When I had window air conditioners in my home, every fall I dutifully covered the back of each unit. The plastic covers served 2 purposes- they protected the parts of each unit that were exposed to the weather. They also kept the chill of winter outside, and out of my house. When I replaced my window air conditioners with a central unit, I planned to care for the box that’s located outside in the weather just as well. But, the installer disagreed. Read this informative article and find out the answer to, “Should you cover your outside central air conditioning unit?”
The Weather in Northern Ohio
Living in northern Ohio is always an adventure when it comes to the weather. We usually run the whole gamut of temperatures and weather conditions in any given year. Sometimes, we’ll experience all 4 seasons in the same day! With all this sun, rain, snow, sleet, hail, wind, searing heat and bitter cold temperatures going on, it’s imperative that anything that has to be left outside be adequately protected. But, when it comes to an outside air conditioning unit, the story may be different.

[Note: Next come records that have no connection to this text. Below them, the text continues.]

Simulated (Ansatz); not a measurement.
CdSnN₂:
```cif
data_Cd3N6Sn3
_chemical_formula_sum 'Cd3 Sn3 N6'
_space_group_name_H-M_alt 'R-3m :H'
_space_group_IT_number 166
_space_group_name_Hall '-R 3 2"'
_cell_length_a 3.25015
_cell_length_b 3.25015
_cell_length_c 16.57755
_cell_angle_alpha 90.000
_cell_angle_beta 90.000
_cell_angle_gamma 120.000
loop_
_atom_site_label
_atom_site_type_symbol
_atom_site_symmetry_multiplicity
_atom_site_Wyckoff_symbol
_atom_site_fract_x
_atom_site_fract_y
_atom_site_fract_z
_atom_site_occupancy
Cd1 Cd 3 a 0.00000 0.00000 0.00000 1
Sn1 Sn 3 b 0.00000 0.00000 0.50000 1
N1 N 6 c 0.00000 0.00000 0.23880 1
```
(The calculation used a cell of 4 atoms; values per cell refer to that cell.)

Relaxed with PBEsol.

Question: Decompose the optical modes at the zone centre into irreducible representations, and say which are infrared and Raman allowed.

The Pros of Covering Your Outside Central Air Conditioning Unit
Covering your central air conditioning unit protects the painted cabinet from the weather. It also keeps the rain, snow, ice, and other precipitation from getting inside the top and side vents. More importantly, covering it up during the off seasons keeps leaves, small tree branches and other debris out of the working components.
The Cons of Covering Your Outside Central Air Conditioning Unit
According to the contractor who installed my unit, the biggest con about using a cover is condensation. He says, if you cover the entire cabinet from top to bottom, moisture can easily become trapped between the cabinet and the cover. It can also get trapped inside the central air conditioning unit. The result? The moisture will lead to rust that will corrode and damage the unit. The trapped moisture can also cause mold and mildew to form. Using a full cover on your central air conditioning unit can also provide a place for insects and vermin to nest and live.
One Contractor’s Opinion
Instead of completely covering an outside air conditioning unit, my contractor recommends placing a piece of wood across the top to cover the vents. To keep the wind from removing it, you can anchor it down with a brick or a heavy rock.
He says, if you absolutely feel the need to cover your unit, never use a piece of plastic, a plastic garbage bag, or a plastic tarp. Instead, buy a cover that’s made from a “breathable” material. And then, only cover the top. Leave the sides open so the air can properly circulate around the unit.
The answer to the question, “Should you cover your outside central air conditioning unit?” can be rather confusing. There are several manufacturers who make covers for these units to protect them from the weather and keep them clean. These covers are made from materials like polyurethane and vinyl. Some are even lined to help further protect the unit. But, according to the contractor who installed my central air conditioning unit, a man who has been in the business for 40 years, these covers aren’t for me.
When I checked the owner’s manual, there was no mention of covering the unit. It only talked about periodically shutting off the electricity to the central air conditioning unit, removing the top, and removing any dirt or debris that may be inside.
So, my advice is, talk to your contractor and consult the owner’s manual that came with your outside air conditioning unit. And, decide for yourself whether to cover it during the off seasons or not.